It’s the summer of 1984, Margaret Thatcher is in power and the National Union of Mineworkers is on strike, prompting a London-based group of gay and lesbian activists to raise money to support the strikers’ families. Initially rebuffed by the Union, the group identifies a tiny mining village in Wales and sets off to make their donation in person. As the strike drags on, the two groups discover that standing together makes for the strongest union of all. Starring Bill Nighy (The Best Exotic Marigold Hotel), Imelda Staunton (Vera Drake), Dominic West (300) and Paddy Considine (Hot Fuzz). (Dir. by Matthew Warchus, 2014, UK, 120 mins., Rated R)

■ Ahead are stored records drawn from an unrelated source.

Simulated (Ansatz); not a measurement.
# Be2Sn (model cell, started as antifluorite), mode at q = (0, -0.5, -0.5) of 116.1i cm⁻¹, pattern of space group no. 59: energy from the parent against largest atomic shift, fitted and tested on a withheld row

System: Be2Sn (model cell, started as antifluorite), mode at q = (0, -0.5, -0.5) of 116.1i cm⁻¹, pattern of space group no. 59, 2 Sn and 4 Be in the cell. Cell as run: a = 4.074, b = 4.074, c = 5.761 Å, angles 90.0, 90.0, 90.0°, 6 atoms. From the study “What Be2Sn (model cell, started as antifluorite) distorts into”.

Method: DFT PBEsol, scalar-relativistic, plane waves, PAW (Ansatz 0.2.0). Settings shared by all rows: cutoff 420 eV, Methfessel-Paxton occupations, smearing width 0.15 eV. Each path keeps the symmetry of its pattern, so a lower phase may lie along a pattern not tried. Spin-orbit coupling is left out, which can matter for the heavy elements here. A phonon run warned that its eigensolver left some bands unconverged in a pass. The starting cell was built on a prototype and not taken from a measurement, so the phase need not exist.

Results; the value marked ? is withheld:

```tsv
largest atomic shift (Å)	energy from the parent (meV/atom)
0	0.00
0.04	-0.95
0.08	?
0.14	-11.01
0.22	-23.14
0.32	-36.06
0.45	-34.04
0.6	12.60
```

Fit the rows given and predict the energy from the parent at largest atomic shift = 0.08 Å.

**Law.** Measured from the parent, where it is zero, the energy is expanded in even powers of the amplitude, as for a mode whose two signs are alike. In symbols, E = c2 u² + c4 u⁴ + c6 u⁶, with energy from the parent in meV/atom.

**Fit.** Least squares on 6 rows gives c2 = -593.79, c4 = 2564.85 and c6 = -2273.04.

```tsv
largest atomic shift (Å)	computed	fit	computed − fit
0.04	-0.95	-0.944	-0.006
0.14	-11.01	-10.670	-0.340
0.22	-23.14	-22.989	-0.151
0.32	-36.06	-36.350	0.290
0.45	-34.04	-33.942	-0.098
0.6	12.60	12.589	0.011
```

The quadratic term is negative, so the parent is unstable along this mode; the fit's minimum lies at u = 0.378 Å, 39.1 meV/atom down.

Carolyn’s note: I saw this movie yesterday and it is an amazingly touching, true  story about how gays/lesbians in London in 1984 helped raise $ for striking coal miners in England and the U.K., and were befriended by a mining community in Wales (but not without adversity).   It is an unlikely alliance of cultural communities and it does show that love and acceptance can conquer hatred and prejudice. Lots of British humor and accents for lovers of foreign films as well. The beginning of the  AIDS/HIV epidemic is also addressed.

“Pride” opened on Oct. 24 and is staying another week, till Nov. 6th.  Playing 2:30 p.m. and 7:15 p.m. at the independent Loft Cinema, 3233 E. Speedway Blvd. Tucson.